Thursday, May 25, 2017
Memorial Day is a national holiday that has become synonymous with the unofficial start of summer, picnics and camping season. While we look forward to Memorial Day as a time to relax, the true story behind this holiday is more somber and worthy of remembrance. Did You Know?
1. Memorial Day was originally called Decoration Day as a day of remembrance for those who have died in service of the United States of America. Since Memorial Day honors those who have made the ultimate sacrifice for our Nation you should not wish someone a "Happy Memorial Day."
2. Over two dozen cities and towns claim to be the birthplace of Memorial Day. While Waterloo N.Y. was officially declared the birthplace of Memorial Day by President Lyndon Johnson in May 1966, it’s difficult to prove conclusively the origins of the day.
3. Memorial Day was borne out of the Civil War and a desire to honor our dead. It was officially proclaimed on 5 May 1868 by General John Logan, national commander of the Grand Army of the Republic.
4. General Logan proclaimed Decoration Day to be the 30th of May, 1868. He selected that date because it wasn’t the anniversary of any particular battle.
5. The first state to officially recognize the holiday was New York in 1873. By 1890 it was recognized by all of the northern states.

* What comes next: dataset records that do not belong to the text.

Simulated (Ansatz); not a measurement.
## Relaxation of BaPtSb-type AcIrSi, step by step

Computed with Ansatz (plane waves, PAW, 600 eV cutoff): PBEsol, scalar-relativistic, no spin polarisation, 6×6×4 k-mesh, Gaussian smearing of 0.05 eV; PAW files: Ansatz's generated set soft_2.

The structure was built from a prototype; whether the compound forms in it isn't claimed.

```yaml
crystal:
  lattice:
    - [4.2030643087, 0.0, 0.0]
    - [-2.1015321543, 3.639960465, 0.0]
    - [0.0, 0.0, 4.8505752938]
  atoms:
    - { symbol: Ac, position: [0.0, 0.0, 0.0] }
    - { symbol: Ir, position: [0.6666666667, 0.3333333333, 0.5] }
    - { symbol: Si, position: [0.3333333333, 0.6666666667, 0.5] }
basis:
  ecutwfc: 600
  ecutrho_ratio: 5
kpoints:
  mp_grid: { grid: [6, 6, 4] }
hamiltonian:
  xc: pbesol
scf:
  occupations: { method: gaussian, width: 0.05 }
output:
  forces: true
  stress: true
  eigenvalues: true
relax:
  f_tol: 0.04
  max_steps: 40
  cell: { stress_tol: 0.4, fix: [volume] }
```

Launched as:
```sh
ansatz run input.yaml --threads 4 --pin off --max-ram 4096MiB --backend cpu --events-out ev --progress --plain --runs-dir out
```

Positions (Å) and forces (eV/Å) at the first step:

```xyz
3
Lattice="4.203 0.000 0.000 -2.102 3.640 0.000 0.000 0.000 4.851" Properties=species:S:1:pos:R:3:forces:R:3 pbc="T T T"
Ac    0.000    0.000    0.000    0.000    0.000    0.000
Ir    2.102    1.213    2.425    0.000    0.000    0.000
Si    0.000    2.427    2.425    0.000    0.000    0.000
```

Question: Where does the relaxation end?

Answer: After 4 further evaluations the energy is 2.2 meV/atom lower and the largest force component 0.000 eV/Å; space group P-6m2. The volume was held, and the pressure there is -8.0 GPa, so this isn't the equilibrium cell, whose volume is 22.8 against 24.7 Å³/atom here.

6. The South refused to acknowledge the day, honoring their dead on separate days until after World War I (when the holiday changed from honoring just those who died fighting in the Civil War to honoring Americans who died fighting in any war).
7. Moina Michael conceived of an idea to wear red poppieson Memorial day in honor of those who died serving the nation in war. She was inspired by the poem “in Flanders Fields”. She was the first to wear the red poppy and sold poppies to her friends and co-workers with the money to benefit servicemen in need.
8. Shortly before Memorial Day in 1922 the VFW became the first veterans’ organization to nationally sell poppies.Two years later their “Buddy” Poppy program was selling artificial poppies made by disabled veterans. In 1948 the US Post Office honored Ms. Michael for her role in founding the National Poppy movement by issuing a red 3 cent postage stamp with her likeness on it.
9. In traditional observance, the flag of the United States is raised briskly to the top of the staff and then solemnly lowered to the half-staff position, where it remains only until noon. It is then raised to full-staff for the remainder of the day. The half-staff position remembers the more than one million men and women who gave their lives in service of their country. At noon, their memory is raised by the living, who resolve not to let their sacrifice be in vain, but to rise up in their stead and continue the fight for liberty and justice for all.
10. Traditional observance of Memorial day has diminished over the years and many Americans have forgotten the meaning and traditions of the day. At many cemeteries, the graves of the fallen are increasingly ignored or neglected. Most people no longer remember the proper flag etiquette for the day. While there are towns and cities that still hold Memorial Day parades, many have not held a parade in decades.
11. The website www.usmemorialday.org was created in the fall of 1994 to be a central point of information about Memorial Day in the United States of America, help restore its original intent, and to provide others a chance to share their feelings, pride, respect, and honor for those that gave their all.